If you've spent even just a few Saturday mornings watching television cartoons, then you're probably familiar with the image of an opera singer whose loud, high notes causes glass to shatter. Is such a thing really possible? In physics, this phenomenon would be considered an extreme case of resonance or sympatheic vibration.
The tuning fork is a useful instrument for investigating sound vibrations because it vibrates at only one frequency, in contrast to most musical instruments that produce several different frequencies simultaneously. If the stem of a tuning fork is set on a table top, the tone becomes louder because the fork forces the table top to vibrate. Because the table top has a larger vibrating area, the sound is more intense. This principle of forced vibrations is applied in most musical instruments by using a part of the instrument, such as the piano sounding board, to intensify the sound.
Now imagine two matched tuning forks with the same frequency mounted on sounding boxes, side by side. The vibrating column of air set up by one tuning fork will cause the other tuning fork to vibrate weakly. This action is resonance, or sympathetic vibration, at work. Resonance occurs when the natural vibration rates of two objects are the same or when one has a natural vibration rate that is a multiple of the other.

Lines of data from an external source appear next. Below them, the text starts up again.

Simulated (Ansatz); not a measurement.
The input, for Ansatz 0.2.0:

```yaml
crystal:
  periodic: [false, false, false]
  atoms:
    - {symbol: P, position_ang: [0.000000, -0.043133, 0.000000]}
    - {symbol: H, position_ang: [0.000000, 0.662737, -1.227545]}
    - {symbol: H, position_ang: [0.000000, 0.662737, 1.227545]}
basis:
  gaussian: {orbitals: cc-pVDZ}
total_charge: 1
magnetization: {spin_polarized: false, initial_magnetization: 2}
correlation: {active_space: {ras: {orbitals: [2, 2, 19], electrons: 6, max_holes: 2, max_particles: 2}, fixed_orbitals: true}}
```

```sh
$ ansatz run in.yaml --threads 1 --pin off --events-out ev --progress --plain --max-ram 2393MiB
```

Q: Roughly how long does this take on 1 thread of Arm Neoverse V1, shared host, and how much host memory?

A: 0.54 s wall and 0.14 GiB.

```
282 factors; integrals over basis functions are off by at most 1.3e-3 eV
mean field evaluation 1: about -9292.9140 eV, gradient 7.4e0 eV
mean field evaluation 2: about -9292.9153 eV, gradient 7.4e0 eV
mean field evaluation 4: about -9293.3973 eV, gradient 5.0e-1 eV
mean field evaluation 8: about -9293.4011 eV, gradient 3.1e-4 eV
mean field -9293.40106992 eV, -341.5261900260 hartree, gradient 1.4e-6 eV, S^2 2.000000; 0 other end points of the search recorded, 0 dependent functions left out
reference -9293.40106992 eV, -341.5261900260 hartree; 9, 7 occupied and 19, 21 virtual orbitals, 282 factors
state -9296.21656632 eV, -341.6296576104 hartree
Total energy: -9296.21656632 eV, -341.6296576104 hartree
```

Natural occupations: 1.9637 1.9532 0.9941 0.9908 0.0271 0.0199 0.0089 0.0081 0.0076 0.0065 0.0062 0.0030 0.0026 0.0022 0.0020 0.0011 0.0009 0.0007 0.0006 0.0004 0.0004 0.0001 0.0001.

So how does the opera singer force the glass to crack with just the vibration of her voice? First, the singer must be able to sustain a note perfectly in tune and project it loudly (doing so is much more difficult that it sounds). The reason this works is because every glass flexes in sympathy with every note sounded near it. If the resonant frequency of the singer's voice is loud and steady enough, it could cause the glass to break once the vibrations of the glass build up past its elasticity limit, causing it to fail.